Supreme Court Sets Standard for Religious Discrimination Claims

On June 1, 2015, the U.S. Supreme Court ruled in the case of Equal Employment Opportunity Commission v. Abercrombie & Fitch Stores, Inc., resolving the question of whether an applicant must demonstrate that a prospective employer had actual knowledge of his or her need for a religious accommodation in order to sustain a claim of religious discrimination. In an 8 to 1 decision authored by Justice Scalia, the Court ruled that a job applicant can establish a disparate treatment claim of religious discrimination by showing that the applicant’s need for a religious accommodation was the motivating factor behind the employer’s decision not to hire him or her. The Court made it clear that an applicant is not required to show that the prospective employer had actual knowledge of his or her need for a religious accommodation.

For employers, this decision makes it abundantly clear that they may not decline to hire an applicant because of a known or suspected need for a religious accommodation, regardless of whether the applicant has informed the employer of the need for an accommodation. Accordingly, employers should be very careful about making hiring or other employment decisions because of a practice of the applicant or employee that they suspect is religiously based. The decision will put the employer in the proverbial “rock and a hard place”. We have long taught employers not to inquire about religion, disability or other protected classes. Interviewers in particular will have to be trained to navigate the minefield when they are confronted with an obvious religious practice, such as headscarves or beards. It the employer has a dress codes, care should be taken to ask whether there is any reason why the applicant cannot conform. The Court makes it clear that then making a decision on the need for accommodation is prohibited.

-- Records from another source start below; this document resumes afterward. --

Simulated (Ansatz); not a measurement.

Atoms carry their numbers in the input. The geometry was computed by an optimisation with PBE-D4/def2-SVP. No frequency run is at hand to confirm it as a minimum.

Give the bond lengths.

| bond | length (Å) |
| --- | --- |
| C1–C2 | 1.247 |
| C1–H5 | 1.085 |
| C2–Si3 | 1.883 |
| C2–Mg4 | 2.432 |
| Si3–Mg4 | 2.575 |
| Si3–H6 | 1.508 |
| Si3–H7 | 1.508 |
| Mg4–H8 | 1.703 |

Title VII of the Civil Rights Act prohibits an employer from refusing to hire an applicant or discharging an employee based on a “religious observance or practice.” The Abercrombie & Fitch case involved an applicant who was not hired for a position as a sales employee at Abercrombie & Fitch after wearing a headscarf to her interview. The company took the position that the applicant was not hired because the headscarf conflicted with the neutral “look policy” that Abercrombie & Fitch had established for its sales employees which prohibited employees from wearing “hats.” Neither the applicant’s religion nor her need for an accommodation was addressed during the interview or otherwise before the decision was made not to hire her. However, the manager who interviewed the applicant stated that she believed that the headscarf was worn for religious reasons. The EEOC sued Abercrombie & Fitch on behalf of the applicant.

The District Court ruled in favor of the EEOC. Abercrombie & Fitch appealed the decision to the Tenth Circuit Court of Appeals which reversed the decision granting judgment in favor of the EEOC on the basis that the employer must have actual knowledge of the need for accommodation to be liable under Title VII. The EEOC took the case to the Supreme Court.

Before the Supreme Court, the EEOC argued that Title VII’s prohibition against religious discrimination is triggered when the employer knows of a specific practice and understands that practice to be religious in nature. Abercrombie & Fitch, on the other hand, argued that in order to be protected under Title VII the applicant or employee must inform the employer about their need for a religious accommodation.

In rejecting Abercrombie’s argument and finding in favor of the EEOC, the Court emphasized that, unlike other antidiscrimination statutes (like the Americans with Disabilities Act), Title VII does not include a knowledge requirement. The Court determined that to read a knowledge requirement into Title VII would be inconsistent with the language of the statute and a knowledge requirement could only be added by Congress, not the Court. The Court also rejected Abercrombie & Fitch’s argument that its neutral policy should be analyzed under a disparate impact theory.

In its decision, the Court emphasized that knowledge and motive are two distinct concepts and that Title VII focuses only on an employer’s motivation in deciding not to hire an applicant. In this context, the Court determined an employer’s refusal to hire an applicant because of his or her religious practice is synonymous with refusing to accommodate that practice and turns the employer’s decision not to hire into an intentional act constituting disparate treatment under Title VII. In drawing these conclusions, however, the Court did note that its ruling is limited to circumstance in which the employer has reason to believe that the applicant may have a need for a religious accommodation. The Court did not address what liability may exist for an employer who refuses to hire an applicant based on a practice that the employer does not suspect is religious but that is, in fact, religious.

One very interesting aspect of the case is the Court’s statement that religious practices, unlike other Title VII bases, must be treated with more than “mere neutrality”. In the Court’s words, “Title VII does not demand mere neutrality with regard to religious practices—that they be treated no worse than other practices. Rather, it gives them favored treatment.” To support that statement, the Court cites a provision of Title VII that in fact does not distinguish religion from other Title VII bases. Perhaps because elsewhere Title VII requires reasonable accommodation for religion, the Court unambiguously concluded that “Title VII requires otherwise-neutral policies to give way to the need for accommodation.”

Concluding that an applicant can sustain a disparate treatment religious discrimination claim solely on a showing that the employer did not hire the applicant because it believed the applicant would need a religious accommodation, the Court remanded the case to the Tenth Circuit for further consideration. Both the EEOC and Abercrombie & Fitch will have more days in court, but under the Court’s new standard.